Standing stone, Baile Dhúlocha, Co. Galway
Co. Galway |
Stone Monuments
On the south-western slope of Binn Shléibhe, known in English as Ben Levy, a lozenge-shaped boulder of conglomerate rock sits on a small upland plateau, looking out over Lough Corrib.
It is only a metre tall, modest by the standards of prehistoric standing stones, yet its proportions are deliberate: the two flat faces are oriented precisely to the north-west and south-east, and packing stones remain visible around its base, placed there by whoever first set it upright in the ground. The stone was not recorded until December 2014, when Colm Mac Diarmada came across it in an area of rough grazing and cut-away bogland, making it one of the more recently discovered examples of this monument type in County Galway.
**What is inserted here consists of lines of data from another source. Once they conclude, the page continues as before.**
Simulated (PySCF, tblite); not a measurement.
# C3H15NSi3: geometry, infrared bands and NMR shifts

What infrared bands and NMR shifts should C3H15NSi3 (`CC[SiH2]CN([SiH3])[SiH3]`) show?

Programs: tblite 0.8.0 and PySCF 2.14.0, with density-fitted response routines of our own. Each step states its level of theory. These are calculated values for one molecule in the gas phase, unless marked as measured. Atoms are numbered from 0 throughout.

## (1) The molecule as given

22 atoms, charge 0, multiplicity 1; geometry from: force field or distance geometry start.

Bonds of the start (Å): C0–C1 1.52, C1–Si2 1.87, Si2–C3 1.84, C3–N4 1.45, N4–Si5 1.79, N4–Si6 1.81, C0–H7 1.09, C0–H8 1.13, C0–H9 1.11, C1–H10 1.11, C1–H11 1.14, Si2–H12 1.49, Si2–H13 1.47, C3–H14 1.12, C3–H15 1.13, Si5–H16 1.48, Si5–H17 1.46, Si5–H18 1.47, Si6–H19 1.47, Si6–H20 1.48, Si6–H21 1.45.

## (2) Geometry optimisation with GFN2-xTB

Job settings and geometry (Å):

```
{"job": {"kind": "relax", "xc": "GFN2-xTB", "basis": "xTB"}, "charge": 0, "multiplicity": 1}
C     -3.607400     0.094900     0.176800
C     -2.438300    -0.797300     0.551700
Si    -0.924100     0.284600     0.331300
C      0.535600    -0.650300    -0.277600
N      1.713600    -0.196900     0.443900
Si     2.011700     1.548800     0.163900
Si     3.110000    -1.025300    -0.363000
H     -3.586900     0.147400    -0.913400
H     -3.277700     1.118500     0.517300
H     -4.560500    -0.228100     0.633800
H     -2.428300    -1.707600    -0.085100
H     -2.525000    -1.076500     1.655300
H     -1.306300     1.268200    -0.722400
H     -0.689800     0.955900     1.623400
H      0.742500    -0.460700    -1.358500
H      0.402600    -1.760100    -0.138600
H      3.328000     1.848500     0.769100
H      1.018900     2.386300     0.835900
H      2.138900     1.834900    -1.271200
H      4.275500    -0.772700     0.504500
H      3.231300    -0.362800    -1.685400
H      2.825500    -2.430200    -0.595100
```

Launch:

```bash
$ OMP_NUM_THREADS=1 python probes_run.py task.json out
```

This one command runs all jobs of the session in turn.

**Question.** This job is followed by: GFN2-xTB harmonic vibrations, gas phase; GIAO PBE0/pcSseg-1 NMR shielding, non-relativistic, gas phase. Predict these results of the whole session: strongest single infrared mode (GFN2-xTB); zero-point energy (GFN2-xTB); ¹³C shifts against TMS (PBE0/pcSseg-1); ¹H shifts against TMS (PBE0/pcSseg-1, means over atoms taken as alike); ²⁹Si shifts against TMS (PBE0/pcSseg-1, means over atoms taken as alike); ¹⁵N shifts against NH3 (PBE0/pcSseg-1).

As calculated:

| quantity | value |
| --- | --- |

The setting tells part of the story. From the plateau, the land opens outward in a wide arc, with panoramic views running from the east, sweeping south across Lough Corrib, and continuing around to the north-west. Whether or not that orientation was intentional, it places the stone in a landscape that was clearly known and used over a long period. Roughly 260 metres to the north-north-west lies a ring-barrow, a low circular earthwork of the kind typically associated with Bronze Age burial practice, consisting of a central mound enclosed by a ditch and outer bank. The two monuments may have no direct relationship, but their proximity on the same upland shelf suggests this plateau was not incidental ground. The bog that once surrounded the area has been cut away over time, leaving the stone sitting on a small residual mound, a consequence of the turf removal rather than any original feature of its construction. The area immediately around the base has also been poached, likely by grazing animals, though the packing stones that stabilised the boulder remain in place.